Thursday, October 17, 2013

Repost - Memory and Mourning

This is a repost from July 2, 2012, entitled "Memory & Mourning".  I believe that I am now living in the fruitful days that have come from the work that was being done in my heart, soul and mind when I wrote this. I miss my mom very much, and while the world doesn't feel quite right without her in it, I am so grateful to have had her as my mum, and to have had the opportunity to know her love for me.  Mum would have liked Brian. She would have been so proud of Grace.  She would have been happy for me.  Not gushy happy. Mum wasn't big on gushy happy.  That's one of the most valuable things that Mum taught me. I have learned that people give love in different ways.  For whatever reason, sometimes a person's love for us can come to us in a manner that may not be as familiar to us as we'd like.  It may not be the way I'd do it.  That doesn't mean it's not love.

Two years. Wow.

I love you, Mum.

Memory and Mourning

Lately I have been finding myself often in a place of memory and mourning.  I have been in mourning for my mother for eight months, but as my heart is adjusting to the reality of her death, my mind is wandering towards other losses, ones that I am beginning to think were never properly mourned.  I have always understood and paid attention to the big losses, like death or the loss of my marriage.  I knew that these things needed to be mourned.  I have spent much of my adult life working through childhood experiences and have mourned losses that lived there as well.

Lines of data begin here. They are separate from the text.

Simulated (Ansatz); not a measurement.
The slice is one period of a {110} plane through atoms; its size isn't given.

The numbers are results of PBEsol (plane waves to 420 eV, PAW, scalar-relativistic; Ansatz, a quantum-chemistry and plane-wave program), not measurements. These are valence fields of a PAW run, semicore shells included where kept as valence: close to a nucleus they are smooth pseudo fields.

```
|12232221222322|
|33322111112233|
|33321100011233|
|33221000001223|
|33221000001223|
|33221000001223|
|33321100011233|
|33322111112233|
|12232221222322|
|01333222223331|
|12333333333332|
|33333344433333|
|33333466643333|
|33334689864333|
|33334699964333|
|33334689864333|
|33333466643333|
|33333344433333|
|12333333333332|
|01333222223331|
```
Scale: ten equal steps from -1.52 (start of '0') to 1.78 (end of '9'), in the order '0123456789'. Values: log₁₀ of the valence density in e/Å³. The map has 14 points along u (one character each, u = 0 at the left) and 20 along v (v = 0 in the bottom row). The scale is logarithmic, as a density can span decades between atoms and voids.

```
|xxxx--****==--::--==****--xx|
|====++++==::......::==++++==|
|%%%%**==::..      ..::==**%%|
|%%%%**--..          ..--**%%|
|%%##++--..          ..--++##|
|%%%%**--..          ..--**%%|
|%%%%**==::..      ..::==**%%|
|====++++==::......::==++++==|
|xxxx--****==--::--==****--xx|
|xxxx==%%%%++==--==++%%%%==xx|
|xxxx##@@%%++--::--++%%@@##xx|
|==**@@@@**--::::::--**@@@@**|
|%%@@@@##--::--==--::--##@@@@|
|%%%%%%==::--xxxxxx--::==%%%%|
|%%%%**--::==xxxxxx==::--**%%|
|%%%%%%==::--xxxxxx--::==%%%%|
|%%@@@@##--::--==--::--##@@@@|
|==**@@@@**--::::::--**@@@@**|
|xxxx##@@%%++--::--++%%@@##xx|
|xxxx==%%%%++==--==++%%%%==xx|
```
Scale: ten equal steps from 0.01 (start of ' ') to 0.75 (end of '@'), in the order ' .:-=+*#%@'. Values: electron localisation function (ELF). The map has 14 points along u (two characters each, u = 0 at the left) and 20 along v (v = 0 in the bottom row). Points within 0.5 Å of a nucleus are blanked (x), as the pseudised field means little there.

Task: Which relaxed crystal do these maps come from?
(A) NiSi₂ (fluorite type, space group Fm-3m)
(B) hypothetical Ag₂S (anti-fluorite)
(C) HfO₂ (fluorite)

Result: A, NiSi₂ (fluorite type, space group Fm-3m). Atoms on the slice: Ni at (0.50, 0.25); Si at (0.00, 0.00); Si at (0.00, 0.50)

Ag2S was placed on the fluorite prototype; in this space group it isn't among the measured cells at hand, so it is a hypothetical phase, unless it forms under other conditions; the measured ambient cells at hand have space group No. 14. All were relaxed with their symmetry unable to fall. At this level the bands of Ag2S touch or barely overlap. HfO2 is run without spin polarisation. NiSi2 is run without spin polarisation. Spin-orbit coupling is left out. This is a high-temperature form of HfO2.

These losses seem smaller, less life changing.  And yet, when I think of them, I find myself weeping.

A promise, made when I was 19, to a dear old man, that I was never able to keep.

A sudden realization, a sharp recognition of a "could-have-been" that left me doubled over in pain and regret.  I generally try to ignore "could-have-beens", but this one held a loss so great, it insisted on being mourned.

The soft look of love, lost, not because of death of the person, but because of death of love within the person. 

Beside these losses, the loss of my mother feels so...clean.  So normal.  I look at her picture and know that I will never, on this earth, see her face or hear her voice again. She was here and now she's not and the entire loss is wrapped in love and affection and holding her hand and telling her that it was okay to want to let go and her asking me, repeatedly, if I needed money, if I was okay, if I had what I needed. 

These other losses leave me stunned.  Broken. And then, I am left with a choice.  I can choose to see them, address them, mourn them, and let them go.  Or I can push them back into whatever heart-crevice they were hiding in and ignore them. Again.

So, I choose to mourn them.  It helps that I am kind of in mourning mode, anyway. Why stop now?  Who knows what God has planned for the space in my life that these things have occupied? 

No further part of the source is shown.